If Mott the Hoople had split up as planned in 1972, the group would still have had a small following with fond memories of the band. Mick Jones, who went on to become a founding member of The Clash, recalled being part of a group of loyal fans called “The Mott Lot” when he was a teenager.
But Mott the Hoople had an even more famous fan in David Bowie, who at that point in the ’70s was working on his landmark Ziggy Stardust record. While auditioning bass players in ’72, Bowie encountered Mott the Hoople’s own Pete Watts in his midst.
Watts told Bowie that Mott was indeed breaking up, and Bowie found the news upsetting. So he helped Mott in the way only a great songwriter could: He gave them a hit. But Bowie didn’t stop at passing “All the Young Dudes” their way.
David Bowie 1st offered Mott the Hoople ‘Suffragette City’
In a 2016 Uncut article on the making of “All the Young Dudes,” the main players discussed how the track came together, starting with Watts’ audition for Bowie. At the time, Mott frontman Ian Hunter said he was aware of Bowie but “didn’t like what he was doing.”
However, Hunter knew Bowie had the magic. There was a telltale sign: “The women lined up after [Bowie’s] show, it was obvious the guy had something,” Hunter told Uncut. But when Mott met with Bowie, Hunter didn’t think the first track he offered would be a good fit.
That track, “Suffragette City,” became a classic Bowie song but might have slipped through the cracks with a lesser-known band like Mott. When Bowie played “All the Young Dudes,” Hunter and Mott knew they could sink their teeth into it.
And that’s exactly what they did. With Hunter’s extended ad-lib in the last minute of “All the Young Dudes,” the song became Mott the Hoople’s first song to reach the UK and the US Billboard charts. Today, it stands as one of the great glam-rock anthems — and remains the group’s biggest hit.
Ian Hunter wondered why Bowie gave Mott ‘All the Young Dudes’
Looking back on the days when Mott the Hoople took off, Hunter told Uncut he was curious why Bowie was handing them a track as great as “All the Young Dudes.” Longtime Bowie guitarist Mick Ronson told him Bowie didn’t like the version he’d recorded (without any spoken “rap” part like Hunter added at the end).
“At the time, [Bowie] told us that he’d written it specially for us, but that turned out not to be the case,” Hunter recalled. For Bowie, the answer was simple: He wanted Mott to stay together because he thought they were great.

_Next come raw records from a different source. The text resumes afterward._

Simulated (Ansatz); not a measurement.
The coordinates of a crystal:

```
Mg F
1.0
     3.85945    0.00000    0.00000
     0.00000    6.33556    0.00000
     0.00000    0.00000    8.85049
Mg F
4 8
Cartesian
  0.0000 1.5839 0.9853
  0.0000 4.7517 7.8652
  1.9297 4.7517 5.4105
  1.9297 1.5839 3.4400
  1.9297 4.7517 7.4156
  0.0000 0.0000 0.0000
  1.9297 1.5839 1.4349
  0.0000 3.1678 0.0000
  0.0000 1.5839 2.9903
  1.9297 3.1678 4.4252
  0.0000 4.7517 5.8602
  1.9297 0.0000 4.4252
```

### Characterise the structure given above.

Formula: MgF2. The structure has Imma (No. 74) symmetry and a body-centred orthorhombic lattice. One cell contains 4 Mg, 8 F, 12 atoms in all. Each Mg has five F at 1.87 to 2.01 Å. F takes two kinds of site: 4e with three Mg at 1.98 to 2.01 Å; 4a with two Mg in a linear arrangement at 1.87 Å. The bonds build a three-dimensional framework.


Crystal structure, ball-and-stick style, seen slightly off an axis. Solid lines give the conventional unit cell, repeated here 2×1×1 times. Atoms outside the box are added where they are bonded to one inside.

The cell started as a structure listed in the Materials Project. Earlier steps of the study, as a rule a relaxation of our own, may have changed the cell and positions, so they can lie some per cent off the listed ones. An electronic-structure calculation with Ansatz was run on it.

“When I first saw them, I couldn’t believe that a band so full of integrity and a really naive exuberance could command such enormous following and not be talked about,” Bowie told NME in 1972. “They broke up [briefly] and I caught them just in time and put them together again.”
Bowie didn’t just give Mott the song that turned the band’s career around; he produced the All the Young Dudes album as well. Decades later, Hunter marveled at Bowie’s generosity. “Who else at that stage in his career would start giving away time and songs to other people?” he asked The Guardian in 2018. No wonder Bowie was so loved — and remains so missed.